25 Jun 2018
Northwestern nanolaser uses same color-changing mechanism as camouflage-capable lizard.
As a chameleon switches its color from turquoise to pink to orange to green, depending on its surroundings, nature's design principles are at play. Inside its skin, complex nano-mechanics are quietly and effortlessly working to camouflage the lizard's appearance to match its environment.Now, inspired by nature, a team at Chicago’s Northwestern University has developed a novel nanolaser that changes colors using the same mechanism as chameleons. They say that the work could open the door for advances in flexible optical displays for smartphones and televisions, wearable photonic devices and ultra-sensitive sensors to measure strain, for example.

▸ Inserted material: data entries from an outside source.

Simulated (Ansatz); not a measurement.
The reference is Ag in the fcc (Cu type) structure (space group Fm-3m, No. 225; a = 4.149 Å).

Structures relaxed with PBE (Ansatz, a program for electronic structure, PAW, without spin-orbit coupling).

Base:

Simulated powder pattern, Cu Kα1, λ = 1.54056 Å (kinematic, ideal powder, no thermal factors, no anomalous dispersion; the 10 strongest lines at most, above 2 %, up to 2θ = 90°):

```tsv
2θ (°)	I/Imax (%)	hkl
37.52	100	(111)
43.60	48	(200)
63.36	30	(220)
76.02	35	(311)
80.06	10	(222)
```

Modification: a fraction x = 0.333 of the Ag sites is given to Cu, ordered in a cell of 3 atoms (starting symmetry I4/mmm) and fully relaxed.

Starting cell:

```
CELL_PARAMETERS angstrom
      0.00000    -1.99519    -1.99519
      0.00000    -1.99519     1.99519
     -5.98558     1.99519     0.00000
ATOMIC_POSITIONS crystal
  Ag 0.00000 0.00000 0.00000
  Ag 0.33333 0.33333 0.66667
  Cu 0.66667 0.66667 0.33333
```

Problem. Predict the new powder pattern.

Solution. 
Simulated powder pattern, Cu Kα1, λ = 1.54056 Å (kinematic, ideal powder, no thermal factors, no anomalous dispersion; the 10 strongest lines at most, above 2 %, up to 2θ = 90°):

"Chameleons can easily change their colors by controlling the spacing among the nanocrystals on their skin, which determines the color presented," said Teri Odom, the Charles E. and Emma H. Morrison Professor of Chemistry in Northwestern's Weinberg College of Arts and Sciences. "This coloring based on surface structure is chemically stable and robust."
The research was published online in Nano Letters. Odom, who is the associate director of Northwestern's International Institute of Nanotechnology, and George C. Schatz, Charles E. and Emma H. Morrison Professor of Chemistry in Weinberg, served as the paper's co-corresponding authors.
In the same way a chameleon controls the spacing of nanocrystals on its skin, the Northwestern team's laser exploits periodic arrays of metal nanoparticles on a stretchable, polymer matrix. As the matrix either stretches to pull the nanoparticles farther apart or contracts to push them closer together, the wavelength emitted from the laser changes wavelength, which also changes its color.
Stretch for color change"Hence, by stretching and releasing the elastomer substrate, we could select the emission color at will," Odom commented. The resulting laser is robust, tunable, reversible and has a high sensitivity to strain. These properties are critical for applications in responsive optical displays, on-chip photonic circuits and multiplexed optical communication.
“Our semiquantum modeling demonstrates that lasing build-up occurs at the hybrid quadrupole electromagnetic hot spots, providing a route to mechanical modulation of light-matter interactions on the nanoscale.”